Robert Gindhart stands by the mailbox Wednesday that he never wanted to put by the curb. He says when the post office forces residents in historic districts to put mailboxes at the curb, it chips away at the historic feel of the neighborhood.

When Robert Gindhart bought his historic home in 2011 overlooking Old Town Brunswick’s Hanover Square, he envisioned a bright future for what was then a house broken up into several apartments.

Gindhart did his homework and set his eyes on restoring the 1850s-built home back to how it was after an 1886 renovation that added second floor porches and an upper-level gazebo to the front.

Today, looking at the house is like stepping into an old photograph, save for one small detail that for Gindhart, makes a big difference — the curbside mailbox on Richmond Street. It doesn’t belong, he said.

“I’d rather have it back on my house like it was,” Gindhart said, standing on the sidewalk in front of his recently painted home. “I was really disappointed to have to do this.”

Although the mailbox was already at the sidewalk when he bought the house, his disappointment turned to frustration when he learned that had he kept the mailbox there, mail delivery would have continued.
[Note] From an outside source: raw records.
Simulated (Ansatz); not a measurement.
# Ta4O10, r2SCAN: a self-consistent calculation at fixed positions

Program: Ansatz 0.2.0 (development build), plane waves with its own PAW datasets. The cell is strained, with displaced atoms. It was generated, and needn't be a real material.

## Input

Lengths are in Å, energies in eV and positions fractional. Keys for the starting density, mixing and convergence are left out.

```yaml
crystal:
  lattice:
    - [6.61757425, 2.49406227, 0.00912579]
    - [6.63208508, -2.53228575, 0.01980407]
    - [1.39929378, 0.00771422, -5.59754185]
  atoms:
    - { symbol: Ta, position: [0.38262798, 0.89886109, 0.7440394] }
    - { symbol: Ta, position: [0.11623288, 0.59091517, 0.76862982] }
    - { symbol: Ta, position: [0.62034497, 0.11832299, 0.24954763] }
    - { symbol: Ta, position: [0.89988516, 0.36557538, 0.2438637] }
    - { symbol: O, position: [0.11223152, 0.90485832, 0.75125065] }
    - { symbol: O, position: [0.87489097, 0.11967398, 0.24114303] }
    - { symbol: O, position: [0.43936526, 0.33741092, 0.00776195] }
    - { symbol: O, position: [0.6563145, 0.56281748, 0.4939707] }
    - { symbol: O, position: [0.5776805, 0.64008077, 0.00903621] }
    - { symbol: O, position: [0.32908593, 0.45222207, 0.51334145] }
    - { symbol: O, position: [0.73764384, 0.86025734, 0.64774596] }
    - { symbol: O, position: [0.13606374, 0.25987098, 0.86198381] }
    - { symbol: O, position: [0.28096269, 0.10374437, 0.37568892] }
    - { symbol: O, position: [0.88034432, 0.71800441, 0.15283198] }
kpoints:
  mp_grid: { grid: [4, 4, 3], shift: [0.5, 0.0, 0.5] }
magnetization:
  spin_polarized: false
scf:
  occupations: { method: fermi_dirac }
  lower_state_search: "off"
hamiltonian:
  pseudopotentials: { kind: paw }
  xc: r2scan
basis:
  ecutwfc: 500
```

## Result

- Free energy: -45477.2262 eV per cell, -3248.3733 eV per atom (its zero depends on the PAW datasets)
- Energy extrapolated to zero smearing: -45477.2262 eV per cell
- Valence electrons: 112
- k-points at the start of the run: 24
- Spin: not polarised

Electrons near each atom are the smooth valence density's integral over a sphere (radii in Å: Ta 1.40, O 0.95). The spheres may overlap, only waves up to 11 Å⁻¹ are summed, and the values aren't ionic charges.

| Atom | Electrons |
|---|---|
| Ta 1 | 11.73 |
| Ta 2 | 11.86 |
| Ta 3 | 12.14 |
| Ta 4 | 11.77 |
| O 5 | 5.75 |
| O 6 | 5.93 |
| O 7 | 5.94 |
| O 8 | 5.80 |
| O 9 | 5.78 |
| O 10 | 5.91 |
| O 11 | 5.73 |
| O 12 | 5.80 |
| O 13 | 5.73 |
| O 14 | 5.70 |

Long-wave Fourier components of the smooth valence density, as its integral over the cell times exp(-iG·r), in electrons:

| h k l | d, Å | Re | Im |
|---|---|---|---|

A note from his mailman told him otherwise. Gindhart, like other recent buyers in the historic Old Town neighborhood, was told he would have to move the box to the curb or begin picking up his mail at the post office.

Old Town is part of a district listed on the National Register of Historic Places.

Now a member of the Brunswick Historic Preservation Board, which ensures aspects of Old Town remain aesthetically historic, Gindhart said he wants new owners to know that if they get delivery to a door-side box, as is historically accurate, they do not have to move their mailbox to the curb.

In a district where many people park on the streets in front of their homes due to a lack of off-street parking, Gindhart said he did not get any mail for several days after moving his box to the curb because cars had parked in front it.

Curbside boxes also take away from the historic look and feel of the neighborhood, he said.

“I really feel we should have a common vision for what (Old Town) should look like,” Gindhart said. “I would love to see some decision that (the postal service) had to deliver mail to the door.”

But as other cities like Avondale Estates, near Atlanta, and Salisbury, N.C., have taken steps to ban curbside mailboxes in their historic districts for similar reasons, the U.S. Postal Service is operating with new policies that make it unlikely anyone who removed a curbside mailbox would continue having mail delivered to the house at all.

“As delivery points increase and mail volumes decrease, we continue to balance the safe and timely delivery of mail with measures to maintain the affordability of mail,” said Dionne Montague, a postal service spokesperson.

With that in mind, the postal service has started encouraging new developments like shopping centers to use centralized delivery points.

“With new residential developments, the postal service no longer allows builders and developers to place mailboxes at the end of driveways,” Montague said. “Instead, cluster box delivery has become the new norm for residential deliveries.”

Door delivery is more expensive and less efficient, Montague said. The average annual cost of door delivery per address is $369 as opposed to $235 for curbside delivery and $165 for cluster box delivery.

But in established neighborhoods like Old Town, Montague said moving a mailbox to the curb is voluntary, despite notes like the one Gindhart received. If a new homeowner did not move the mailbox curbside after receiving a request to do so, Montague said the mail carrier would continue delivering to the existing box, even if it is on the porch.

“While we continue efforts to improve efficiencies, the postal service cannot force customers to relocate their mailboxes from current established delivery points,” Montague said.

“Until an act of Congress says otherwise, any conversions to centralized or curb delivery is 100 percent voluntary and can only be implemented after involvement — and agreement — by the community.”

Which is why Gindhart would like to explore the idea of establishing guidelines for Old Town about where door-side and curbside mailboxes should be.